As Bradenton contractor lawyers, we are well aware of the risks involved in the construction industry. Many constructions firms fail due to labor shortages, material shortages, and economic downturns. These all play a role in whether or not some projects will be completed. Project owners cannot afford to go bankrupt if a project is not completed. Securing a construction bond is one of the ways they can ensure they are protected from the impact of contractor default.
Sections one and two discussed the most frequently used bonds, why contractors struggle to get bonded, and the importance of financial strength. This section will conclude our three-part series and focus on the misconceptions surrounding construction bonds and more.
Disproving the Misconceptions
When it comes to construction legalities, misconceptions are not far behind. Surety bonds can get a bit confusing, but we will provide some facts to lessen the confusion.
Surety bonds, bail bonds, and insurance are not the same: Insurance protects the purchaser and surety bonds do not. They protect the person (the project owner) who requires the bond. While bail bonds are a type of surety bond, they don’t apply here.

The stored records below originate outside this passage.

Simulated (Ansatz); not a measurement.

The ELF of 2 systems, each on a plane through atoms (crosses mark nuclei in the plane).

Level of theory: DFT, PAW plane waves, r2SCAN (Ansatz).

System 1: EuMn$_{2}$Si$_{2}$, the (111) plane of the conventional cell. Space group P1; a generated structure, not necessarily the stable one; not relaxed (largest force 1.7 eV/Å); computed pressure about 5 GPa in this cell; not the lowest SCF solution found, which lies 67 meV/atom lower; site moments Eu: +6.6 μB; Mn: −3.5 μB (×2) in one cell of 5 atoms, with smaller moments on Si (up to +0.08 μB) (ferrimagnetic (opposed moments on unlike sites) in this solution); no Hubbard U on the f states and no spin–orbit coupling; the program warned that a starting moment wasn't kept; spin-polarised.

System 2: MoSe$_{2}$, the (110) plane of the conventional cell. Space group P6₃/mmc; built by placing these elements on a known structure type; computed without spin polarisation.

You don’t pay the full amount of the bond: You only pay a percentage. Unless you are financing a surety bond, you don’t make monthly payments. Seek a quote from a reputable surety company.
Bad credit will not disqualify you: There are bad credit options available for contractors.
Don’t Despise Small Beginnings, Leverage Them
Bonds are for your protection. This is why increasing your capacity for higher bonds takes time. Larger bonds are built on a foundation of smaller and steady projects as well as a good relationship with your surety. The key is to complete every job properly, on time, and work diligently to avoid claims. If you are not qualified to work on a larger project, resist bidding because you will run into problems during the operation. Once your track record and financials are strong, you can bid on larger projects and the surety will likely extend higher bonds to you.
How to Increase Your Approval Rate
The bonding process can be rigorous but contractors can put themselves in a more favorable position by submitting clear, complete, and accurate financial statements and other relevant documents. It is also critical to demonstrate that your financial situation is strong (working capital, net worth, and profitability). Stay in contact with the surety company and keep them abreast of your work progress.
Disclaimer: The information contained in this article is for general educational information only. This information does not constitute legal advice, is not intended to constitute legal advice, nor should it be relied upon as legal advice for your specific factual pattern or situation.